# Changelog

Stay up to date with the latest Boulder Opal release notes

## Q-CTRL Python 17.0.0

March 1, 2022

### What's new

- New way to authenticate for Q-CTRL Python package.
- To authenticate, you can simply call qctrl auth or qctrl = Qctrl( ) without any additional arguments. An authentication link will open up automatically, or be provided for you to open in your browser of choice. You will be asked to enter your credentials if you are not already authenticated on our web app.

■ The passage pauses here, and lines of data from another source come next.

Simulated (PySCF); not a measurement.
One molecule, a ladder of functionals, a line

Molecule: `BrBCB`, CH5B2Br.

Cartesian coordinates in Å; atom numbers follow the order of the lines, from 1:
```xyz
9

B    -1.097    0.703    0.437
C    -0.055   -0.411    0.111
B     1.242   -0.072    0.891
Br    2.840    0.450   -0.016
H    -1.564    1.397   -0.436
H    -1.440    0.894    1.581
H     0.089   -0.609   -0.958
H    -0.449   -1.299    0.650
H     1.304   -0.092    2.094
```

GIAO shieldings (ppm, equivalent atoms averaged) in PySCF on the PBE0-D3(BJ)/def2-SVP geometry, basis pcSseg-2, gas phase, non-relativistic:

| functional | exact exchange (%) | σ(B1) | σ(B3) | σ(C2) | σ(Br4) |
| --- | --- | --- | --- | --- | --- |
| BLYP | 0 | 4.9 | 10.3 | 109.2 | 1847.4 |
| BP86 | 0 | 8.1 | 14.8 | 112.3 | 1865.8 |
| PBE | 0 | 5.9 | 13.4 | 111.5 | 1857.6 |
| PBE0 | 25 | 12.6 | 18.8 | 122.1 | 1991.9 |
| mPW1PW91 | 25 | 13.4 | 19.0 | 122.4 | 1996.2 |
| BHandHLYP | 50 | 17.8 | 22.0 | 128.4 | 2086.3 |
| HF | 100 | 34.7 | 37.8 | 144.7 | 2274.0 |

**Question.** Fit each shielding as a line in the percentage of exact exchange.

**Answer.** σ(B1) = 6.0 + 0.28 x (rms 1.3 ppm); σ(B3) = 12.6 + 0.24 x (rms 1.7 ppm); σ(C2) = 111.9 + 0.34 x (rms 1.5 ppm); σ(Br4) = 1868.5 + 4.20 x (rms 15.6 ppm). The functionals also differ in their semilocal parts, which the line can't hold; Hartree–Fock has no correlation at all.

- New capabilities added to the calculate_optimization and calculate_stochastic_optimization optimizers to provide more flexibility on how you can configure optimizations.
- A new parameter
`max_iteration_count`

has been added to calculate_optimization function so that you can now include a stop condition for the optimizer to save time and compare the impact of input parameters on convergence more easily. See an example of how to do this in the user guide: How to tune the parameters of an optimization. - You can now retrieve the cost history of your optimization process to visualize the convergence and simply find the most suitable parameters for your system. See examples on how to use it in the user guides: How to tune the parameters of an optimization and How to tune the learning rate of a stochastic optimization.

- A new parameter
- A new parameter initial_values has been added in optimization_variable so that you can now set initial search values. See an example in the user guide: How to characterize the bandwidth of a transmission line using a qubit as a probe.
- New nodes are available that allow you to change the shape of tensors and perform tensor contraction. Learn more about them in the reference documentation for Boulder Opal.
- The graph context manager and access methods on the graph object via Qctrl.operations namespace has been removed. To migrate and create a graph, change code from:

`with qctrl.create_graph() as graph:`

`# Lines involving qctrl.operations, e.g.:`

`x = qctrl.operations.multiply(2, 3)`

into

`graph = qctrl.create_graph()`

`# Lines involving graph.node (instead of qctrl.operations.node)`

`x = graph.multiply(2, 3)`

- The deprecated operations and parameters listed below have been removed.
- Removed hessian_matrix operation in favor of hessian. Consult its reference here for more details.
- Removed recommend_arnoldi_k operation and krylov_subspace_dimension parameter from density_matrix_evolution_pwc operation as now you can directly set the precision of the integration via its error_tolerance parameter. Consult the operation’s reference here for more details.

## Boulder Opal web app

March 1, 2022

### What’s new

- New activity monitor features.
- You can track active jobs and review job history.
- You can now select and terminate multiple jobs simultaneously.
- You can find jobs by searching action id or using the job status filter.
- With action id provided in Jupyter Notebook and activity monitor, you can use it to retrieve previous results with the qctrl.get_result method.
- You can retrieve the results of previously run jobs using the qctrl.get_result method with an action id provided by the activity monitor or your local environment. See an example on how it’s used in our user guide here.

- Boulder Opal Changelog
- You can find the latest additions and updates to Boulder Opal Python package, documentation, and web app in our changelog.

- As a Boulder Opal user, you can also experience our Black Opal product, an interactive quantum computing learning platform, and other services through your account.

## Boulder Opal documentation

March 1, 2022

### What’s new

- We have recently updated and extended our documentation. It contains everything that you need to work with Boulder Opal and get up to speed with it.
- Get started guide provides you with a brief overview and a quickstart with Boulder Opal.
- Tutorials introduce you to the essential Boulder Opal features with hands-on exercises.
- Topics provide background information, explanation, and high-level discussion of key Boulder Opal concepts.
- User guides help you solve real-world problems using Boulder Opal with examples containing fully executable code.
- Application notes highlight new research results realized through use of a range of Boulder Opal capabilities. They demonstrate how leveraging different parts of the Boulder Opal toolset can solve major control challenges in the field.
- Technical reference includes the details of Q-CTRL Python package API. It contains the details on how the package works and how to use it.